Predicting when and how Russia’s war against Ukraine will end is a very difficult challenge. The basic scenarios may seem similar to a football match: a Ukrainian victory, a Russian victory, or a draw.

However, the situation is much more complex than a football match. Sports are played according to clear rules, recognized by both teams. Compliance with these rules is controlled and enforced by a referee, whose decisions are accepted by all sides. In football, what is considered a win, a draw and a loss – the difference in goals scored – is clearly defined and respected by both teams. Moreover, a football match (although it may be a big deal in some cases) is far from an existential, life-or-death affair. The consequences of any one outcome usually do not have major implications for other important areas – like the fates of dozens of countries and the lives of hundreds of millions of people, including the security, independence and territorial integrity of those states and their citizens.

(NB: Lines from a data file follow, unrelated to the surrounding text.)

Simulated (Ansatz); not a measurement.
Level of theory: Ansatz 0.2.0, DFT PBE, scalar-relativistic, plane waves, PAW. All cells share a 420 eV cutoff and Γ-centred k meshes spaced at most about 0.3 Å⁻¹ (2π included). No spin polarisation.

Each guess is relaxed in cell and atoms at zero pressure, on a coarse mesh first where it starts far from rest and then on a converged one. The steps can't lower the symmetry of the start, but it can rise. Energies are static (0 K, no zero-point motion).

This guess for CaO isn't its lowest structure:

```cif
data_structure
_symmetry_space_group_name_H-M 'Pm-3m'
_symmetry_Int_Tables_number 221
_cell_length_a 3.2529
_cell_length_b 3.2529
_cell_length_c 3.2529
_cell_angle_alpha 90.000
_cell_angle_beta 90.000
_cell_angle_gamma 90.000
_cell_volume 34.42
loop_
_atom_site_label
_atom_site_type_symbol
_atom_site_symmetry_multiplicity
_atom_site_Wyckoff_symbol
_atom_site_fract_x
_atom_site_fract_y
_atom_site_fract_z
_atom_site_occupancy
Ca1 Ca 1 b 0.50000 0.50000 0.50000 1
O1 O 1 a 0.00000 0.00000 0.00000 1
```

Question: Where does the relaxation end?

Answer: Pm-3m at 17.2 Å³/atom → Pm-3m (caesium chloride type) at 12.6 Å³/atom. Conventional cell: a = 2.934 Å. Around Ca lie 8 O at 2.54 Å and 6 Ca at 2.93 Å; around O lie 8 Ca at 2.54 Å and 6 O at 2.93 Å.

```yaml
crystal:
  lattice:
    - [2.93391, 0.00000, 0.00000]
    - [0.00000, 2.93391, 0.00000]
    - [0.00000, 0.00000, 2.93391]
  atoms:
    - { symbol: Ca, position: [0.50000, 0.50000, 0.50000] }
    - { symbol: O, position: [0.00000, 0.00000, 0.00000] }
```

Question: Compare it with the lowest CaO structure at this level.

Given the public discourse and the attitudes of many Western diplomats and intellectuals over the present war, it increasingly appears that these differences are not recognized by those who (consciously or not) push for a compromise in Ukraine, a kind of “draw.” Many continue to do so, no doubt in good faith and well-intentioned. But history offers abundant evidence that the road to hell is paved with good intentions.

So let us first try to define what can be considered a victory for Ukraine, what can be considered a victory for Russia and what can be considered a “draw.”

Ukrainian victory

Ukraine’s victory is the easiest to articulate because Kyiv has clearly defined it and repeatedly emphasized it, mainly through President Volodymyr Zelenskiy. In particular, it means a restoration of Ukraine’s territorial integrity within the pre-2014 borders, future security guarantees, criminal consequences for Russian war crimes and reparations for the material damage caused. Ukrainian membership in NATO and the European Union should also be part of (and a guarantor of) its victory.

Let us add that the legitimacy of these objectives, and accordingly of a Ukrainian victory, is quite strong. They are in accordance with international law, are supported by most of the Ukrainian population and are promoted by legitimate political representatives elected in free and democratic elections.

Russian victory

Victory for Russia is much harder to define, for several reasons. At first, Moscow’s aim in invading Ukraine was to take over the whole of the country and remove its legitimate, democratically elected government. After a blitzkrieg fiasco in the spring of 2022, the goal became taking control of as much of Ukraine as possible, and then annexing four specific regions (Luhansk, Donetsk, Zaporizhzhia and Kherson) to Russia.

Exactly what the Kremlin’s goal is today is not entirely clear. In one sense, the details do not terribly matter. The fundamental, unquestionable goal of President Vladimir Putin’s Russia can be seen from the outset as denying a Ukrainian victory: preventing Ukraine from existing as an independent, sovereign country that not only controls its own territory but also freely decides its future based on the will of the majority of its people. This is the basic objective that Russia is pursuing in Ukraine and which it has been pursuing ruthlessly and aggressively, in contravention of international law – not only today but since at least 2014.

Two outcomes

In this light, there are not three, but only two essential scenarios for the course of Russia’s war against Ukraine. There is no “draw.” Any outcome other than a Ukrainian victory, as they define it, would qualify as a victory for Russia.

At the same time, Ukraine will not be able to win without the help of its Western allies. While already at historically high levels, this assistance remains insufficient to deliver a Ukrainian victory. And, to reiterate, any compromise, frozen conflict or other form of stalemate means a Russian victory.

Neither Ukraine nor Russia will get to decide which of the two possible scenarios is realized. Both sides are doing and will do everything they can to win, and they cannot do much more than they are now doing. Instead, the winner will be decided by the West. The question is whether it will understand that there are only two viable options and help Ukraine further and faster than it has done so far.

Almost a year ago, I wrote about why I do not consider any compromise with President Putin to be a solution to the war. Over the past year, there has been ample evidence suggesting that a “draw” means victory for Russia. Yet the risk of such an outcome has not declined, but rather increased.